If you want to do this well, you really should consider extending printf(). Sadly, the GNU library doesn't seem to support registering a corresponding scanf() format. — Toby Speight
– Toby Speight, Commented Feb 8 at 15:11
user1018684, given the explosion of BitInt integer types available now with C23, perhaps we should design 4 functions: signed to/from string, unsigned to/from string, that all take a bit-width n argument. This 128-bit set of yours is good, yet arbitrary width-n is not that much of an extension. Hmmm, maybe *printf() was already extended for that...? — chux
– chux, Commented Feb 9 at 21:51
@chux When I asked the question, I was actually expecting something like this to already be ready somewhere in the drawer. I don't know what C23 contains, do I have to worry that it defines the types without offering functions for them? — user1018684
– user1018684, Commented Feb 9 at 22:11

chux · Accepted Answer · 2025-02-08 16:55:35Z

Caller unable to detect no conversion

A call like strtou128(" -xyz"); simple returns 0 with no indication of a failed conversion.
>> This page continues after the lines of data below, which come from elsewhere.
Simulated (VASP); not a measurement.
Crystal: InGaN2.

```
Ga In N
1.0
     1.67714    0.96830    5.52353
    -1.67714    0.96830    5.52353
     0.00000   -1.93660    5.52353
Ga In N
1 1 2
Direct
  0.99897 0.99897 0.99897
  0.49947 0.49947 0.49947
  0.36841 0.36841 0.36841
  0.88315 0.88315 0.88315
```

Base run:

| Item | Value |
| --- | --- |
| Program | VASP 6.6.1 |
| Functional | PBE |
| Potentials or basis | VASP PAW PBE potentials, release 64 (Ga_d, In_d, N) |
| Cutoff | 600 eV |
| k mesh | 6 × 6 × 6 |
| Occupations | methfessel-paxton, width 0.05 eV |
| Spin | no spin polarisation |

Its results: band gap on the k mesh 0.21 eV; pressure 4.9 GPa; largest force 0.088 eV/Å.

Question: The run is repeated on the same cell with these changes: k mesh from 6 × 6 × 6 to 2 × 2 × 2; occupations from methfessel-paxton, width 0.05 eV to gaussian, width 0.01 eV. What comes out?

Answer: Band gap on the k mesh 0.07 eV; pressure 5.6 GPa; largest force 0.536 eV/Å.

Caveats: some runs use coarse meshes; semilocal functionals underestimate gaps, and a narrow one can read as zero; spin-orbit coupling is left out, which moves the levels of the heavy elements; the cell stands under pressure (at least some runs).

`char* i128tostr( int128 x )` risk issues returning a `static` buffer

Consider returning const char * to discourage users from altering the buffer.
Consider passing in a buffer like here or a compound literal.

Candidate `i128tostr()` code reduction

Something like below which handles MAX, MIN values and zero nicely. I suspect it's about 40% of OP's code.

  // Start filling from the end.
  char* p = &arr[sizeof arr - 1];
  *p = '\0';  // This eliminates need to initialize `arr[]`.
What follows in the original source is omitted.